Media, Civil Rights and Open/Closed Networks
MARK LLOYD: The ability to communicate is fundamental in a democracy, and was fundamental actually to create a democracy. Those of us who also believe that free markets are of value also believe the communications and information is fundamental for markets to work in a way that actually solves the interests of investors and the interests of those that we modern folks think of as consumers. The founding fathers never even used the word consumer. Can you imagine? Imagine that.
The story that I tell about the relationship between civil rights and communications policy is not the story that you usually hear about, you know, all the brave reporters in the north reporting about all those terrible things happening in the south. The story that I tell is Martin Luther King met with a guy named Everett Parker in New York City about what it was that Parker at the United Church of Christ could actually do to help the Negro movement in the south.

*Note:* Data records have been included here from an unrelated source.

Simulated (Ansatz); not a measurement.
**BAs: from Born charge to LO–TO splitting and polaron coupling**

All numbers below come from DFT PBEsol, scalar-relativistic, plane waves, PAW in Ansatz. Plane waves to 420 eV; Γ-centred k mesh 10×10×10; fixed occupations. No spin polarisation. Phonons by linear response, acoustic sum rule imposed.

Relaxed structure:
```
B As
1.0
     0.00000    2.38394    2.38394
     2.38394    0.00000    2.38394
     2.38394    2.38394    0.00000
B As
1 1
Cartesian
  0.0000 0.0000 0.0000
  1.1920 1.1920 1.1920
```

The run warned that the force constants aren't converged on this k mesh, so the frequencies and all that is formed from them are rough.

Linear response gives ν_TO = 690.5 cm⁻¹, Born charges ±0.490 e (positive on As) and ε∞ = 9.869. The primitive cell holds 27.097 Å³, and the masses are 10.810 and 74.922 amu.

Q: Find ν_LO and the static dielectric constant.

And, King said, “Can you do something about the television stations?” Parker was a broadcaster. He knew something about broadcasting, and King who was at this time, this is the early 60s, one of the most visible people in America, was having a lot of problems because of the fact that there were segregationists running television stations and radio stations in the south who were not broadcasting his messages that were broadcasting the messages of the White Citizens Council and other places in the south. And when King would do an interview at NBC or CBS in New York, the broadcasters in the south would cut the signals to those interviews or documentaries and put up a sign saying, “Sorry, cable trouble.”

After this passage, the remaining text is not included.